August 30, 2017
Sierra Nevada Corporation’s (SNC) Dream Chaser® spacecraft was delivered to NASA’s Armstrong Flight Research Center (AFRC) in January 2017 to undergo several months of testing in preparation for its approach and landing flight later this year.
The Dream Chaser is being prepared to deliver cargo to the International Space Station under NASA’s Commercial Resupply Services 2 (CRS2) contract as early as 2020. Before SNC can begin to manufacture the final design of the vehicle, a series of ground tests must be done with a test article to validate aerodynamics, flight software and control systems.
Here is a brief overview of several tests that have been completed to date on the Dream Chaser at NASA’s AFRC:
The Dream Chaser must undergo several tow tests to validate the performance of the spacecraft’s nose skid, brakes, tires and critical elements of the Guidance, Navigation and Control system of the Dream Chaser. During these tow tests, the vehicle is towed by a pickup truck to various speeds. Once the top speed is reached, Dream Chaser is then released from the tow hitch and the vehicle’s braking system is then used to bring it to a complete stop. View a video of the tow test.
Moments of Inertia (MOI) Tests: March 22 to April 1, 2017
SNC partnered with the Flight Loads Laboratory at NASA’s Armstrong Flight Research Center to perform mass properties measurement testing on the Dream Chaser. The vehicle mass properties were successfully characterized allowing the team to better estimate the flight performance. Testing the vehicle in multiple configurations over multiple test runs reduced the testing uncertainty and provided accurate results.

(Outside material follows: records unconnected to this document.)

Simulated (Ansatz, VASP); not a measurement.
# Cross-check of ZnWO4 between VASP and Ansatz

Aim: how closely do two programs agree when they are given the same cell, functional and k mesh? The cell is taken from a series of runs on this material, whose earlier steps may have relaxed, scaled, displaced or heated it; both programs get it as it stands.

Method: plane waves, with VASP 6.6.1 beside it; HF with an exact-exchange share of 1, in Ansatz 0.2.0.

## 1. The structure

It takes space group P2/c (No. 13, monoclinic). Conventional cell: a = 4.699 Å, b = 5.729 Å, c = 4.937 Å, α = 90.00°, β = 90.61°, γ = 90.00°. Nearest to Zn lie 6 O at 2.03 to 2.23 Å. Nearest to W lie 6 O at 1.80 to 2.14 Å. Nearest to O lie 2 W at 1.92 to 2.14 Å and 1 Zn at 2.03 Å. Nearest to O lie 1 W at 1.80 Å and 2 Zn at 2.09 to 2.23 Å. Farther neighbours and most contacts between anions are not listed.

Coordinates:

Airborne - Ground Resonance Test: April 24-26 2017
SNC, again partnering with the AFRC Flight Loads Lab, measured the structural response of the Dream Chaser spacecraft to programmed flight control system sweeps at various frequencies. This test was performed with the Dream Chaser in an airborne configuration (landing gear retracted) and resting on the Flight Loads Lab "soft support" system to simulate an airborne environment. This test was the sister to the Rollout - Ground Resonance Test performed in Louisville, Colorado in December 2016.
Radar Altimeter Calibration: April 28-29, 2017
These tests were completed in Hangar 4833 (the former Space Shuttle hangar used for Enterprise) at AFRC. This test involved two cranes lifting the test article at three different pitch angles and deploying the gear at the max crane height during each test case. The main objective of this test was to demonstrate the integrated functionality and performance of the radar altimeters with the landing gear stowed, during landing gear deployment, and after landing gear deployment. Additional objectives included demonstrating that the radar altimeters worked simultaneously as well as independently.
Ground and Airborne - Gain Margin Tests (GMT): May 15 and May 22-24, respectively
Our Guidance, Navigation and Control System engineers designed specific software filters to ensure the Dream Chaser structure responds well to flight control surface inputs. Gain Margin Tests were performed in both ground and airborne configurations to evaluate specific flight control surface inputs and verifying fundamental laws of aerodynamics. The airborne gain margin tests were performed on the flight loads lab and ground testing was performed while Dream Chaser was on its landing gear.
Additionally, the team just completed their first Captive Carry Test, allowing them to refine helicopter crew techniques, gather a wide variety of additional data on the vehicle and provide an opportunity for the flight control team to train prior to the Free Flight Test.
The Dream Chaser spacecraft’s Free Flight Test is slated for later this year.